TeX4ht system has the ability to translate any TeX or LaTeX document into other markup formats such as SGML, HTML, XML, MathML, OpenOffice format, Braille, etc. The system has an extensive load of TeX packages, hypertext fonts, a post-processor for dvi and another post-processor to generate CSS and image files of math formulae and equations. It works in three different stages. Given below is the summary (extracted from TeX4ht’s documentation by Eitan), of how the translation process works.

The system can be activated with a sequence of commands of the following form, typically embedded within a script.

       latex      x            (or ‘tex x’)
       latex      x
       latex      x
       tex4ht     x
       t4ht       x

The three compilations with LaTeX (or TeX) are needed to ensure proper links. The approach is illustrated in the following picture.

Translation process

The schematic diagram of the translation process.

  • x.tex: This is a source TeX or LaTeX or other TeX file that imports the style files tex4ht.sty and *.4ht. (The name is arbitrarily chosen for the purpose of our discussion here.) The style files define the features for the output.
  • tex4ht: The output of TeX is a standard dvi file interleaved with special instructions for the post-processor namely, tex4ht to use. The special instructions come from implicit and explicit requests made in the source file through commands of TeX4ht.

    The utility tex4ht, which is a binary program, translates the dvi code into standard text, while obeying the requests it gets from the special instructions. The special instructions may request the creation of files, insertion of HTML code, filtering of pictures, and so forth.

    In the extreme case that the source code contains no commands of TeX4ht, tex4ht gets pure dvi code and it outputs (almost) plain text with no hypertext elements in it.
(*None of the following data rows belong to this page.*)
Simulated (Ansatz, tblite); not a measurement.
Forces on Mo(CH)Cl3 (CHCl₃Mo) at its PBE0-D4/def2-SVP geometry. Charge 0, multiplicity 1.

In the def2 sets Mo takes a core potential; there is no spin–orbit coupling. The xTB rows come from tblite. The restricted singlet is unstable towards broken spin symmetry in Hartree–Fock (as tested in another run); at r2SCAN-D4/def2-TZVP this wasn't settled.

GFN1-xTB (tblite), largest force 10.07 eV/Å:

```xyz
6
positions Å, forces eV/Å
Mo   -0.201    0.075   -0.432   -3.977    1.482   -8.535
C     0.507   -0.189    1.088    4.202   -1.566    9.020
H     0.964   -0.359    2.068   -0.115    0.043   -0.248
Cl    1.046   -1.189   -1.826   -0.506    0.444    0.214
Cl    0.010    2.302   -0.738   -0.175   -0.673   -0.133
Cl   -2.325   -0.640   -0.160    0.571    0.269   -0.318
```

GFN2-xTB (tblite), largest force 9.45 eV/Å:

    The special (\special) instructions seeded in the dvi code are not understood by dvi processors other than those of TeX4ht.

  • x.idv: This is a dvi file extracted from x.dvi, and it contains the images needed in the HTML files.
  • x.lg: This is a log file listing the pictures of x.idv, the png files that should be created, CSS information, and user directives introduced through the \Needs{...} command.
  • t4ht: This is an interpreter for executing the requests made in the x.lg script.